How do personality traits influence susceptibility to persuasive misinformation?

Personality shapes how people evaluate and share information through stable dispositions that influence cognition, emotion, and social behavior. Research grounded in the Big Five framework links traits like openness, conscientiousness, and agreeableness to different patterns of responsiveness to persuasive misinformation. Underlying cognitive styles are also critical: analytic thinking versus intuitive, quick judgments determine whether someone scrutinizes a claim or accepts it. Daniel Kahneman at Princeton University articulated this dual-process model, which helps explain why some individuals are more resistant to misleading persuasive appeals while others rely on intuition and social cues.

Cognitive and dispositional causes

Personality affects the mental processes that create susceptibility. Individuals high in openness tend to seek novel information and may therefore encounter and sometimes adopt fringe claims, while those high in conscientiousness are more likely to verify sources and exhibit skepticism. Research by David G. Rand at MIT and collaborators has found that greater reflective cognitive style and engagement with analytic processes correlate with reduced belief in false headlines, illustrating how disposition and cognitive strategy interact. Nuance matters: openness can foster critical curiosity in some cultural contexts while promoting credulity where fact-checking norms are weak.

Social dynamics and consequences

Traits that shape social behavior influence propagation of persuasive misinformation. High agreeableness and collectivist cultural norms can increase willingness to share information that maintains social bonds, even if inaccurate; this amplifies misinformation in tight-knit communities and contested territories. Sander van der Linden at University of Cambridge demonstrates how social influence and identity signaling alter receptivity, and how targeted interventions can inoculate audiences against manipulation. The consequences extend beyond individual belief: persuasive misinformation can erode public trust, distort democratic debate, and undermine responses to public-health and environmental crises, including climate policy debates that depend on accurate shared facts.
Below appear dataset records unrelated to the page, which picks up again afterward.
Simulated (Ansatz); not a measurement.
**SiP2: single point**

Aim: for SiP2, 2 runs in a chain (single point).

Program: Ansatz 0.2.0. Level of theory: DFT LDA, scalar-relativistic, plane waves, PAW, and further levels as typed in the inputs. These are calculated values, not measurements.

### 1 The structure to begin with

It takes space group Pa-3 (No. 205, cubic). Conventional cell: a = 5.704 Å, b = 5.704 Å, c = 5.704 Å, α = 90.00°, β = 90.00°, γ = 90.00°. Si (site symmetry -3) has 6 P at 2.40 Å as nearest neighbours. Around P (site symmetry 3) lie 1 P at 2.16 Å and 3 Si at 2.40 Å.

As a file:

Understanding personality’s role suggests tailored strategies: strengthening analytic skills and media literacy among groups low in reflective thinking, and designing respectful, identity-aware corrections for communities where social cohesion drives sharing. These approaches recognize that susceptibility is not mere gullibility but a product of cognitive style, dispositional priorities, and cultural context that together shape how persuasive misinformation takes hold.